With the demand for books describing the rise of China and regional dynamics in Asia, more and more translations of works from Asian thinkers have been making it into English. Back in 2015, Shiraishi Takashi, professor and prominent foreign policy commentator in the daily newspapers of Japan, gave a series of influential lectures that were collected and edited into a book. Maritime Asia vs Continental Asia: National Strategies in a Region of Change presents a framework for examining the changing political environment in Asia.
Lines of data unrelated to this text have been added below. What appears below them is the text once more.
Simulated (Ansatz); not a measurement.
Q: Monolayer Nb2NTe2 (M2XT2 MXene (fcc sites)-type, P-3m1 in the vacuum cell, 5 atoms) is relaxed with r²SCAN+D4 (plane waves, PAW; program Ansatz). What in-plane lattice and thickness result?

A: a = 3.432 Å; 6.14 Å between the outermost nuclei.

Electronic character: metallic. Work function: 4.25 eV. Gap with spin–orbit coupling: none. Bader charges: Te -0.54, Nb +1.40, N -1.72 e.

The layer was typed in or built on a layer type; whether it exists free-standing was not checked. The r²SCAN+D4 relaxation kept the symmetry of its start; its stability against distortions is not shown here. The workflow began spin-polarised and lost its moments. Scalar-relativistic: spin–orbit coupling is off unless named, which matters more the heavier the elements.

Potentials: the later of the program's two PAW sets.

The author highlights key trends, suggesting ways Japan can navigate this new Asia framed along maritime and continental lines. This English translation provides a rare glimpse into how Japanese thought leaders view Japan’s role in the face of a strengthened China. The 2008-2009 financial crisis dispelled any remaining confidence in regional American primacy, opening a gap for China to try and step into. This shift in geopolitics saw Japan, once perfectly content as merely an economic actor working in the background, now pushed onto the frontline of China’s growing power.
Shiraishi positions himself not as a traditional realist or liberal internationalist, claiming his methodological approach is one of “eclecticism.” He writes: “the theory of hegemonic shifts tilts rather too far toward realism” and “to assume that states can act and think rationally and logically simply does not accord with reality.” Despite raising these objections, the content of his book heavily leans on traditional realist paradigms, concluding that 21st-century Japan should engage in “politics of power and balancing”.
The book is divided into four sections. The first is a familiar macroeconomic analysis of a rising East and declining West, the familiar “Asian Century” narrative. Here Shiraishi lays the bed for seeds of risks to look out for and mitigate. For example, he identifies wealth disparity as political risk: economic development leads to rising expectations of the population which need to be addressed through wealth transfer. Another risk for national strategy makers is falling into the middle income trap. Shiraishi points out that “economic growth… will have an impact on the balance of power” giving the orthodox view that macroeconomic policy is key to a national strategy. Countries must pursue policies to improve their position in global value chains while avoiding policies that may cause the flight of investment.
The middle sections cover the current status of the United States and China, and a number of ASEAN states respectively. Unfortunately, as the original Japanese version of the book was published in 2015, this new release misses the transformative years of the Trump and Xi regimes. For this English-language edition it would have been well worth the effort of adding an addendum for as the subtitle of the book suggests, Asia is a “region of change.”
Shiriaishi concludes with a consideration of Japan’s place amongst the dynamic Asian context presented in the book. He argues Japan must come up with a “grand strategy”. No longer the region’s foremost economic power, Japan still can lead in the rebalancing of Asia. Among other things, Shiraishi suggests moving the regional security architecture away from the US-centric hub-and-spokes system, established in the 1950s, to a network of alliances. Japan has been actively following this suggestion under the Free and Open Indo-Pacific banner. Japan also looks to have followed Shiraishi’s line in strengthening the global financial order by bringing the Trans-Pacific Partnership (TPP) to completion as the Comprehensive and Progressive Agreement for Trans-Pacific Partnership (CPTPP) after the Trump Administration backed out the United States in 2017.
Shiraishi has long been an influential voice in mainstream Japanese foreign policy thought, and so it is not surprising to find, six years after its original publication, that the Japanese government has generally followed his script. The one piece of Shiraishi’s advice Japan has yet to follow is facing up to its own imperialist and colonial past. As an acclaimed scholar working on Southeast Asia for decades, Shiraishi is very familiar with this topic, and the book urges reconciliation in its final pages.
Despite six years having passed since the original publication, this English edition of Maritime Asia vs Continental Asia contains useful insight into establishment Japanese thought. Beyond that there are some interesting ideas worthy of further exploration. Buried amid the theoretical scaffolding of the first chapter is a fascinating account of how uneven urbanization is creating new regional hub cities which compete with one another across transnational lines, effectively dissipating centralized power. However, despite his “eclectic” methodology, Shiraishi’s thesis is not particularly novel, essentially arguing that in this transformative era Japan must step up and fight to maintain the status quo—the customary clarion call of a declining power.